To be sure, in the grand scheme of things, “that pesky Meccan heresy,” as one writer has characterized Islam, is just one component part of the whole world-system of unbelief wrought by the Fall and is thus simply one among many revolutionary attempts to counter the Gospel. Or, perhaps better, Islam is just a single aspect of the one great error of revolt against God. So for instance, radical Islamicists from the House of Saud, the Hashemite kingdoms, Hammas, or the PLO have through the years lent support to revolutionary and/or terrorist organizations around the world like the IRA, the Red Brigade, the Shining Path, and the Khmer Rouge to say nothing of their complicity with the Kaiser, il Duce, and the Fuehrer--thus, revealing their essential, innate revolutionary character. They are, were, and ever will be kith and kin, fellow-travelers, and birds of a feather--part of the same revolt against the truth and the Truth.
But during the past 1000 years, the most persistent, plaguing, and noxious of the many and varied pretenders to truth in this chaotic but unified revolution has undoubtedly been Islam. It should probably not surprise us to learn then that the literature of the West has reflected this great conflict in a myriad of ways that we might not have noticed before if our own troubles with Islam had not come to dominate the headlines, define our foreign policy, and give new urgency to the day-to-day mission of our churches.
Themes revolving around the persistent conflict with Islam crop up in the oddest places, it seems. They intrude on William Shakespeare’s plays and Walter Scott’s novels. They make prominent appearances in the great poetic works of Dante, Milton, Chaucer. They form the backdrop for the stories of Robin Hood, Richard the Lionheart, Wallace and Bruce, Don Quixote, St. Francis, St. Louis, El Cid, Marco Polo, Henry the Navigator, Columbus, Magellan, King Arthur and the Knights of the Round Table. They even make appearances in Pilgrim’s Progress, The Charge of the Light Brigade, Huckleberry Finn, Moby Dick, The Talisman, Greenmantle, and Ivanhoe.
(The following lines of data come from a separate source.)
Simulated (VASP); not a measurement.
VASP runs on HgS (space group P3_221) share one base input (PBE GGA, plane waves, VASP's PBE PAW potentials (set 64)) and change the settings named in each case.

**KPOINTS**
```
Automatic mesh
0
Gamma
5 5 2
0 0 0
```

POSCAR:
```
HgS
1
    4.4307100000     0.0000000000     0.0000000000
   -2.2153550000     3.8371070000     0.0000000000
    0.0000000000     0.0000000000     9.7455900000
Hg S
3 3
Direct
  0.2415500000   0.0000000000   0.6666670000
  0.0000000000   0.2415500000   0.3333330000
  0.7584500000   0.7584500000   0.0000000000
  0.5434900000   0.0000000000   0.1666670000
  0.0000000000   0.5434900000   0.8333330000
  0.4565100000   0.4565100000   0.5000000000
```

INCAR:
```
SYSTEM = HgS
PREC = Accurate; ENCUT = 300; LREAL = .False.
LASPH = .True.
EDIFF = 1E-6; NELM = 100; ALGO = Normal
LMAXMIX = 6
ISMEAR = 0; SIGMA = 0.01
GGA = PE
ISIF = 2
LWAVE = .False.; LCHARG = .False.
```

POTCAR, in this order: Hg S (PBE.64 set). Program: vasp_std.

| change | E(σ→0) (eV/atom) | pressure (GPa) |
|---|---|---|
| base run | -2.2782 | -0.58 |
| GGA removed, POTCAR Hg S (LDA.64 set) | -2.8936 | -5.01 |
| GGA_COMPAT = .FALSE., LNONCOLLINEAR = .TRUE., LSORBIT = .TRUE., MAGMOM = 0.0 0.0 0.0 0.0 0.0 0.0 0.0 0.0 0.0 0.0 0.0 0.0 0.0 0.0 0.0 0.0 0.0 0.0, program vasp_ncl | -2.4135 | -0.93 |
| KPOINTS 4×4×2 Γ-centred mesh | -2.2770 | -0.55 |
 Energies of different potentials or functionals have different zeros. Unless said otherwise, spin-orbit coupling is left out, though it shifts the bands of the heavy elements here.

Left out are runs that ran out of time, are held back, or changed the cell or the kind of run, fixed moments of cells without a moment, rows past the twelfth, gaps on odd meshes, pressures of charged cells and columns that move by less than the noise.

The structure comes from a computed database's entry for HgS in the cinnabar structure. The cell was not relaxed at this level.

Some have even argued that the very idea of the Western-style novel emerged from songs of chivalry, stories of knights in shining armor, and legends of the crusaders. One of the very earliest—and one of the best—of these tales describing the great conflict between Islam and the West is The Song of Roland. It is one of those strange works of literature that is almost entirely fictional but which nevertheless is more truthful than most history books filled with carefully verified facts. Indeed, its “true lies” tell us much about ourselves, our world, and the shaping of Western Civilization that we might not otherwise know.